Example config for s3cmd¶

Getting s3cmd¶

Most linux distributions will have s3cmd in their repos, so a simple apt-get install s3cmd or yum install s3cmd (perhaps after adding the RH/CentOS EPEL repos) should suffice. Otherwise, the project website is http://s3tools.org/s3cmd

Creating a config file¶

s3cmd can be told to output a file containing all options in their current state, but it holds a lot of unneeded information so a simple start config could be as short as the following example and nothing else.

$HOME/.s3cfg:

[default]
access_key = Access_key_goes_here
secret_key = REDACTED
check_ssl_certificate = True
guess_mime_type = True
host_base = s3.sto1.safedc.net
host_bucket = s3.sto1.safedc.net
use_https = True

Simple s3cmd usage¶

When you have the program installed and a config file in place, you can make a bucket and place a file or two in there.

s3cmd mb s3://unique-bucket-name

s3cmd put localfile.txt s3://unique-bucket-name

upload: 'localfile.txt' -> 's3://unique-bucket-name'
524 of 524   100% in  1s    3.68 MB/s  done

s3cmd ls s3://unique-bucket-name

Other commands include sync to synchronize a local folder to S3 storage or the other way around:

s3cmd sync local/ s3://unique-bucket-name
s3cmd sync  s3://unique-bucket-name local/

Make files public¶

If you want to make a certain file publicly available, you can either add -P while uploading afterwards to publish the file.

Before uploading

s3cmd put -P file1 file2 s3://unique-bucket-name

After uploading

s3cmd setacl -P s3://unique-bucket-name/file1

Change to https and inject project id if necessary

The public upload will return a URL to the now-available file but with http://... which you should change to https://. Also, if you use s3 with credentials obtained from an Openstack project you must inject the project id of that project into the public url like this: https://<site>/<project-id>:<bucket-name>/<object-name>

Performance options in $HOME/.s3cfg¶

multipart_chunk_size_mb = 256

The multipart chunk size is tunable, it's there for people with shaky internet connections and mean that files larger than 256MB will be uploaded in pieces. If you see issues with resends, you can try lower sizes like 16MB. After all pieces are completed, an MD5 of the whole file will be compared against the checksum of the local file, to ensure the file was correctly uploaded.

We have uploaded lots of files of sizes above 1G without issues, and using larger chunks will allow s3cmd reach higher speeds at the cost of larger resends in case anything does happen during transport. The upper limit seems to be somewhere above 2G.

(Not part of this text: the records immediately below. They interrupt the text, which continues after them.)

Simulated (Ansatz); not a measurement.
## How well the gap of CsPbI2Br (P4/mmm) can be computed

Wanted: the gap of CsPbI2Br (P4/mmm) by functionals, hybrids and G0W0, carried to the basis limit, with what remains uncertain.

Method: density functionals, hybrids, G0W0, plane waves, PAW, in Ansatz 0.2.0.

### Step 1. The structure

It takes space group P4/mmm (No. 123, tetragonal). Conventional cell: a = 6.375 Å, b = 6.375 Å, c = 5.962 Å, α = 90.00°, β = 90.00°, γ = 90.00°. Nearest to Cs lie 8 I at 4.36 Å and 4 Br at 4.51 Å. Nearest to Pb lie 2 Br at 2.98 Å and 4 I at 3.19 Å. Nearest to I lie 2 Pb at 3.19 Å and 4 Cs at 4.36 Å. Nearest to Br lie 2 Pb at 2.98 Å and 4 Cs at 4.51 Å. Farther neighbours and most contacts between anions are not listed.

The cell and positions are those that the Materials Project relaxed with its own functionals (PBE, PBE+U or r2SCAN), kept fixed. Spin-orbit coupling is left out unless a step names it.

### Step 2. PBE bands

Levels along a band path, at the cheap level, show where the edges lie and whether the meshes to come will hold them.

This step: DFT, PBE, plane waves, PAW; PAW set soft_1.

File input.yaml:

We will not allow unencrypted access, so the https and ssl options should be left as is.

The default http chunk size for each subpart seems low, defaulting to either 4096 or 65536 depending on s3cmd version. If you are on a decent network, you can bump these numbers also for some extra performance.

send_chunk = 262144
recv_chunk = 262144

If you have huge amounts of data to send, you can of course parallelize the whole operation by starting several s3cmd clients, perhaps handling one directory each or with separate --files-from=FILE input lists.

Other flags and options¶

s3cmd has subcommands for many different operations, not all of them applicable to our service, but among the useful ones is the command to synchronize a local folder over to an s3 bucket as a simple backup method.

In that scenario, you might run over the same files over and over and only send the newly arrived files which doesn't already exist at the s3 side.

In order to prevent s3cmd from re-calculating the local MD5 sums on every run, add a

--cache-file=/path/to/cache.md5s to the s3cmd invocation and it will note the timestamp of the files along with the MD5 sum so that it can skip that part on every upcoming run.

s3cmd --list-md5 ls s3://unique-bucket-name

will show the server side checksums, which are also stored alongside with each file. MD5 is not a 100% perfect checksum and intentionally crafted files having the same checksum has been created, so people needing more certainty are encouraged to run other algorithms and store the results alongside with the files for added confidence.